Michael Houlihan and Bonnie Harvey – Workplace Culture Experts & Barefoot Wine Founders

By Michael Houlihan and Bonnie Harvey – Workplace Culture Experts & Barefoot Wine Founders

5 Steps to Build and Develop Trust

5 Steps to Build and Develop Trust 150 150 MIchael and Bonnie Harvey

Every good business relationship is built on trust. From creditors to employees, people need to trust that you’ll treat them the right way. Once trust is established and they know they can depend on you, they will extend their support even further, and may even make exceptions for you. This is essential to business success.

The sooner you show that you’re dependable, the quicker you’ll see the benefits, for instance commitment, devotion, priority ranking, extended credit, increased sales, and more opportunities. You must be proactive! Find ways to show your employees, creditors, and clients that you have their best interests at heart.

Here is our short guide for building and developing trust:


  1. Communicate. And communicate often. Be transparent when it comes to what you’re doing and why. Don’t leave anyone guessing what you’re up to—keep everyone informed! We suggest having regular meetings with suppliers, outsourced services, creditors, and your team. Share important information with them early and often. This alleviates their fears and allows them to feel valued. The more your team knows ahead of time, the more confident they are working with you.

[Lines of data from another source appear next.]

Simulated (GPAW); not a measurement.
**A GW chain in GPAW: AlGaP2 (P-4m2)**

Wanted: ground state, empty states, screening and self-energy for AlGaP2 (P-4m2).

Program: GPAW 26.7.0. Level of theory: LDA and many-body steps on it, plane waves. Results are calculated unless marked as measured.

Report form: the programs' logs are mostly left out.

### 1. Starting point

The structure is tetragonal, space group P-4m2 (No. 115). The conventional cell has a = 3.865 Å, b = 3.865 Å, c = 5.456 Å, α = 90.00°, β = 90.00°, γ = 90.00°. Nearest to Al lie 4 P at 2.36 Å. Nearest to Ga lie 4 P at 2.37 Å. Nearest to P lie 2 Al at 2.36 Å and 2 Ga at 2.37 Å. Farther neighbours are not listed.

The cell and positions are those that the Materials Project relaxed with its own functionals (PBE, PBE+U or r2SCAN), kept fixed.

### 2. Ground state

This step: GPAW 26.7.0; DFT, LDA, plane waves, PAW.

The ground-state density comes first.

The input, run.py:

  1. Be honest! If you purposely reserve information or harbor ulterior motives, you will destroy relationships and your reputation in your industry. Voluntarily discuss loopholes to assure the people you depend on that they will not be exploited. Make it clear that you’re a true partner who is looking out for them, not one who’s waiting to stab them in the back! Prevent them from keeping their guard up. Otherwise, you’ll get only the words of your agreements, not the spirit behind them.


  1. Create strategic alliances. Identify who gains if you gain, and treat them like partners. Share your ideas for growth and development with those who would prosper from a business relationship with you. Figure out how to advance their business while decreasing your need for money. For example, construct contracts for improved terms and free warehousing in return for longer term commitments.


  1. Take care of your customers. Nothing says, “Now that I have your money, you’re stuck with my products” like bad customer service. Customer service takes priority over what you’re selling. When you do your best to make that the sale is made, but can’t be bothered to prevent or fix an issue, you are asking competitors to take your customers. This is detrimental to your long-term business security. Without good customer service, your buyers won’t continue to buy, and they’ll tell others about their negative experience. Customers become devoted supporters when you treat them like a friend.


  1. Be responsible. Don’t try to play the blame game or cover up when you make a mistake. It will only worsen the situation, hurt your relationship, and lose you valuable trust. If you realize you’re going to miss a payment, contact your creditors right away. And be prepared! Develop a strategy that will bring your account up-to-date. This shows your empathy for the risk they’ve taken on you. Remember: You are not judged when everything goes smoothly. You’re judged by how you handle mistakes.

Long-term good behavior is the foundation for trust. In the first stages of a business relationship, trust can be lost easily. How you deal with an awkward situation tells your employees, creditors, and clients all they need to know. It could help them justify putting their faith in you, or it could lead them to regret the relationship. Trust is a lot more than saying, “Trust me.” And you can trust us on that!